Sunday, September 14, 2014

And you want Turkey to help?


NATO member Turkey surprised and upset people this week when it refused to sign on to efforts to stop ISIL. The problem is that Turkey has real issues that a great lumbering US led military effort would only aggravate.
Turkey has sent mixed signals about its willingness to take a more public position alongside the Americans. While Ankara did label the Nusra Front a terrorist organization in June, Turkish opposition figures claim that the government still isn’t doing enough to stop jihadists from using Turkey as their way station to Syria.

Turkey raised more eyebrows this week at a regional summit in Saudi Arabia, where Turkish officials declined to sign onto a communique expressing support for the campaign against the Islamic State.

But there are other complicating factors that prevent Turkey from taking too prominent a role, not least the fact that the Islamic State is holding dozens of Turkish hostages. In June, the jihadists stormed the Turkish consulate in Mosul, Iraq, and seized 49 personnel, including the consul general. Ankara appears to be taking pains to mute its public criticism of the Islamic State for now, presumably so as not to shut the door on the hostage recovery effort.

“Turkey is a European and regional power but does not yet seem fully committed to dealing with the Islamic State,” Anthony Cordesman, a former defense official who’s now with the Washington-based Center for Strategic and International Studies, wrote in a commentary this week.
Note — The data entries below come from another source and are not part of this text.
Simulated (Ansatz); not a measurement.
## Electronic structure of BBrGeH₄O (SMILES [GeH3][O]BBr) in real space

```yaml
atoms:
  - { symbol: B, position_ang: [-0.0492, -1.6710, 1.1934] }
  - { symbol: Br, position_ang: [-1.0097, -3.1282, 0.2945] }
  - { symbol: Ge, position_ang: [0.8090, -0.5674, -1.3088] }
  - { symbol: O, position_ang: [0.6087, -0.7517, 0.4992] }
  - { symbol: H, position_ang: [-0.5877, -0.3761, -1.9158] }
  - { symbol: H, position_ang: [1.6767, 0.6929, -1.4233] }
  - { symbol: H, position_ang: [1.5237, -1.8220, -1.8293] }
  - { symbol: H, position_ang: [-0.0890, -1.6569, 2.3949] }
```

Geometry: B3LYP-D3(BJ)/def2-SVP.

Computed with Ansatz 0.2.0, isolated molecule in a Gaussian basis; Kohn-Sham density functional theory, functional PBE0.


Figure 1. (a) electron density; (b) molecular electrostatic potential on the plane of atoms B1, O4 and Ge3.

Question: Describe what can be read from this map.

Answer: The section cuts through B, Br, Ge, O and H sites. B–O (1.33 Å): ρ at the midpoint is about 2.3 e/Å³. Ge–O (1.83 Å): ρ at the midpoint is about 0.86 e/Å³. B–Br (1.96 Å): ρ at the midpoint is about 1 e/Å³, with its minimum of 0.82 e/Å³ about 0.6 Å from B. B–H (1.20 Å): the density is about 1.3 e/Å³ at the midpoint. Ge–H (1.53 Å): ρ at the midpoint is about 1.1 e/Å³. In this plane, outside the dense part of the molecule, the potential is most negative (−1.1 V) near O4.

“It fears any form of Kurdish separatism, has hostage issues, has major problems in securing its southern border, and does not want more of a Syrian or Iraqi crisis on its southern borders,” Cordesman wrote. “At least some elements in Turkey also seem to benefit from trade with the Islamic State and others are happy to support the Iraqi Kurds in their separatist efforts.”
Turkey has been an established nation for many years now, but it still has deep rooted problems that have moved nearer the surface as the power of the military has receded. It is more fragile than it would care to admit and is walking carefully at the edge of the mess in Syria and Iraq.